I like challenges :)
Here's my working solution:
/((["'])(?:\\[\s\S]|.)*?\2|\/(?![*\/])(?:\\.|\[(?:\\.|.)\]|.)*?\/)|\/\/.*?$|\/\*[\s\S]*?\*\//gm
Replace that with $1
.
Fiddle here: http://jsfiddle.net/LucasTrz/DtGq8/6/
Of course, as it has been pointed out countless times, a proper parser would probably be better, but still...
NB: I used a regex literal in the fiddle insted of a regex string, too much escaping can destroy your brain.
Breakdown
((["'])(?:\\[\s\S]|.)*?\2|\/(?![*\/])(?:\\.|\[(?:\\.|.)\]|.)*?\/) <-- the part to keep
|\/\/.*?$ <-- line comments
|\/\*[\s\S]*?\*\/ <-- inline comments
The part to keep
(["'])(?:\\[\s\S]|.)*?\2 <-- strings
\/(?![*\/])(?:\\.|\[(?:\\.|.)\]|.)*?\/ <-- regex literals
Strings
["'] match a quote and capture it
(?:\\[\s\S]|.)*? match escaped characters or unescpaed characters, don't capture
\2 match the same type of quote as the one that opened the string
Regex literals
\/ match a forward slash
(?![*\/]) ... not followed by a * or / (that would start a comment)
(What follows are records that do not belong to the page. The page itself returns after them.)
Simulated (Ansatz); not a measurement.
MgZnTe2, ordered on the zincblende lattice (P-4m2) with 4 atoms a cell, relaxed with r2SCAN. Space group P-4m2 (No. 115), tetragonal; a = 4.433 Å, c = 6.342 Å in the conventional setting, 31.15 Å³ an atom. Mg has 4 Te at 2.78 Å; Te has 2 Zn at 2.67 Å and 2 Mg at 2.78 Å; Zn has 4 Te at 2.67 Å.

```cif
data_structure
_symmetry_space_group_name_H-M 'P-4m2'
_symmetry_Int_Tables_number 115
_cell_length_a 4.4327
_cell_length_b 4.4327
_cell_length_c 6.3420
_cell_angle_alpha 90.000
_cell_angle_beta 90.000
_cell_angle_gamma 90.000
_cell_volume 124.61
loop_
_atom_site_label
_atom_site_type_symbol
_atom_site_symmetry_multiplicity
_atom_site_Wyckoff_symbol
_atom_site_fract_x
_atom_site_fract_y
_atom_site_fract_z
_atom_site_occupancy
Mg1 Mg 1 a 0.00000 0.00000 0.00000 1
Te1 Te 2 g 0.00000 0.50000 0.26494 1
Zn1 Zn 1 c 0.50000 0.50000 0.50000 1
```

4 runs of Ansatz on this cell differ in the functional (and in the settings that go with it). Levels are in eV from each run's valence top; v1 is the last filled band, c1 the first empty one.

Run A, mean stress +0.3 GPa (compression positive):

(?:\\.|\[(?:\\.|.)\]|.)*? match any sequence of escaped/unescaped text, or a regex character class
\/ ... until the closing slash
The part to remove
|\/\/.*?$ <-- line comments
|\/\*[\s\S]*?\*\/ <-- inline comments
Line comments
\/\/ match two forward slashes
.*?$ then everything until the end of the line
Inline comments
\/\* match /*
[\s\S]*? then as few as possible of anything, see note below
\*\/ match */
I had to use [\s\S]
instead of .
because unfortunately JavaScript doesn't support the regex s
modifier (singleline - this one allows .
to match newlines as well)
This regex will work in the following corner cases:
- Regex patterns containing
/
in character classes: /[/]/
- Escaped newlines in string literals
Final boss fight
And just for the fun of it... here's the eye-bleeding hardcore version:
/((["'])(?:\\[\s\S]|.)*?\2|(?:[^\w\s]|^)\s*\/(?![*\/])(?:\\.|\[(?:\\.|.)\]|.)*?\/(?=[gmiy]{0,4}\s*(?![*\/])(?:\W|$)))|\/\/.*?$|\/\*[\s\S]*?\*\//gm
This adds the following twisted edge case (fiddle, regex101):
Code = /* Comment */ /Code regex/g ; // Comment
Code = Code / Code /* Comment */ /g ; // Comment
Code = /Code regex/g /* Comment */ ; // Comment
This is highly heuristical code, you probably shouldn't use it (even less so than the previous regex) and just let that edge case blow.